ARRESTING FOR SHIP BROKERS’ COMMISSION
In the March 2000 edition of “The Intermediary” we reported on major changes to the law affecting ship brokers’ commission, as was brought about by the coming into force of the Contracts (Rights Against Third Parties) Act 1999. Although it has yet to be tested by the Courts, it appears that the new statute will permit shipbrokers to arrest a ship for charterparty commission.
The grounds upon which a ship can be arrested within the English courts’ jurisdiction are set out in the Supreme Court Act 1981. In order to obtain an arrest the broker would have to show that the commission claim fell within one of its provisions. Section 20 (2)(h) of the Act provides that a ship can be arrested where there is a claim arising out of, or relating to, “the use or hire of a ship”. Before the passing of the Act a ship broker could not take action directly against an owner on the basis of the charterparty commission clause, because of the Doctrine of Privity. English law held that only parties to a contract, the owner and charterer under a charterparty, had rights and obligations which they could enforce. A non-party, such as a ship broker, could not simply sue the owner, even though the commission clause named the ship broker and said he should receive a commission. This was changed by the 1999 Act, and for the purpose of exercising his right to enforce the commission clause, the Act has placed the ship broker in the same position as if he had been a party to the contract. In the circumstances it appears clear that a claim for the enforcement of a commission clause is one which arises out of the “use or hire of a ship”. Chartering brokers may therefore find that their ability to enforce their rights has been increased.

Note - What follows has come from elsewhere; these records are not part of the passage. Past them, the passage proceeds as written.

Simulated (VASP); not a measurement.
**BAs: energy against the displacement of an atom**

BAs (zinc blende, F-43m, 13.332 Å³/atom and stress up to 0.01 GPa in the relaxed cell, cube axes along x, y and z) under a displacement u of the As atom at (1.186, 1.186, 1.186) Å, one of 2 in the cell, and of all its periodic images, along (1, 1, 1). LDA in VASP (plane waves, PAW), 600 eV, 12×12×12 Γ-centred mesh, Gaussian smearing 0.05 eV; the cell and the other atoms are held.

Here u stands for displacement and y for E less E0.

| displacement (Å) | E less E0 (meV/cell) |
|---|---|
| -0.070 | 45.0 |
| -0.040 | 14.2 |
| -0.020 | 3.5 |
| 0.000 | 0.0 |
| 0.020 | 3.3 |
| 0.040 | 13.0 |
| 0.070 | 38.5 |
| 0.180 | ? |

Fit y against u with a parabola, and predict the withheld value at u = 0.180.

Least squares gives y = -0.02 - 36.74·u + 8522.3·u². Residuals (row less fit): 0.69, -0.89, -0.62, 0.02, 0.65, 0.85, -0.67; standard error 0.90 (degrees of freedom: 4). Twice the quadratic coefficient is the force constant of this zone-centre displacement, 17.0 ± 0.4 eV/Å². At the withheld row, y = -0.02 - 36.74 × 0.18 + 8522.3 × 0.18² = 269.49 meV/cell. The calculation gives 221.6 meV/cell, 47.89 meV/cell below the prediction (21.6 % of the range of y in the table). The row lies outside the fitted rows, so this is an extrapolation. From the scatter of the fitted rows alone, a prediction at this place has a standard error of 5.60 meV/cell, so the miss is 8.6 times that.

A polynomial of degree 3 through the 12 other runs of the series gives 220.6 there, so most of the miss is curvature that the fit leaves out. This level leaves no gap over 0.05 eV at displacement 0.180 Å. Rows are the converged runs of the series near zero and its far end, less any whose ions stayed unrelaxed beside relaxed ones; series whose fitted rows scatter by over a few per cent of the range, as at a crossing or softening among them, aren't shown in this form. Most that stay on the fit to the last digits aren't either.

The position is different for sale and purchase brokers. It is market practice that the seller pays the commission which is due on the delivery of the ship. That is unfortunately the very moment that the seller has disposed of the ship and, as a single ship company, the sole reason for its existence. The 1996 New Zealand case S.O.S. Maritime Brokers –v- The Ship Dana Star was unusual as the buyers had specifically agreed to pay their brokers. The New Zealand High Court held, however, that the obligation to pay commission to a sale and purchase broker did not arise out of an agreement in relation “to the use or hire of a ship”, which was the equivalent provision under English law. Sale and purchase brokers regretfully therefore are unlikely to have gained any further rights as a result of the passing of the new law.